/- Exercise 1.3: Basics — More Logic and Proofs -/
/- Question 1: Logical symbols -/
/- For all of the following exercises, it can help to unfold the definition of `not`. This can be
achieved using the tactic `dunfold not`. -/
/- 1.1. Prove the following propositions, using whichever style you prefer. -/
example (p q : Prop) : q → p → p :=
sorry
example (p q r : Prop) : (p → q → r) → (p → q) → p → r :=
sorry
/- This one is a bit tricky. You will need to use the assumption twice. -/
lemma weak_peirce (p q : Prop) : ((((p → q) → p) → p) → q) → q :=
sorry
lemma contrapositive (p q : Prop) : (p → q) → ¬ q → ¬ p :=
sorry
/- 1.2. Intuitionistic logic is extended to classical logic by assuming a classical axiom. There
are several possibilities for the choice of a classical axiom. In this practical work we show the
logical equivalence of three different classical axioms.
For this exercise, avoid using lemmas from Lean's `classical` namespace, because this would defeat
the purpose of the exercise.
Below, Peirce is pronounced like the English word "purse". -/
def excluded_middle := ∀p : Prop, p ∨ ¬ p
def peirce := ∀p q : Prop, ((p → q) → p) → p
def double_negation := ∀p : Prop, ¬¬ p → p
/- Hint: You will need `or.elim` and `false.elim` below. -/
lemma em_imp_peirce : excluded_middle → peirce :=
sorry
/- Hint: Try instantiating `q` with `false` in Peirce's law. -/
lemma peirce_imp_dn : peirce → double_negation :=
sorry
/- We will do the missing implication in the homework: -/
example : double_negation → excluded_middle := sorry -- not now
/- Question 2: Calculational proofs -/
/- 2.1. Write the following proof using `calc`.
(a + b) * (a + b)
= a * (a + b) + b * (a + b)
= a * a + a * b + b * a + b * b
= a * a + a * b + a * b + b * b
= a * a + 2 * a * b + b * b
Hint: You might need `rw`, `simp`, `ac_refl`, and the lemmas `mul_add`, `add_mul`, and `two_mul`.
-/
lemma binomial_square (a b : ℕ) : (a + b) * (a + b) = a * a + 2 * a * b + b * b :=
sorry
/- 2.2. Fill in the gaps in the following proof.

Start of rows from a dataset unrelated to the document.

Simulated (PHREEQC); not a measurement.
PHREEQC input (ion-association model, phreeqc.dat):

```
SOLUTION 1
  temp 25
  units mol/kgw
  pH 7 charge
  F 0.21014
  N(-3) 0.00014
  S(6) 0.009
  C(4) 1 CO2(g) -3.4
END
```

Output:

In part 4 of the course, we will see Lean's mathematical library (mathlib), which contains useful
tactics to reason about arithmetic. Without mathlib, we are forced to take baby steps.
Hint: You might need `rw`, `simp`, `ac_refl`, and the lemmas `mul_add` and `add_mul` (as well as
the induction hypothesis, other local facts, and the definition of `sum_upto`).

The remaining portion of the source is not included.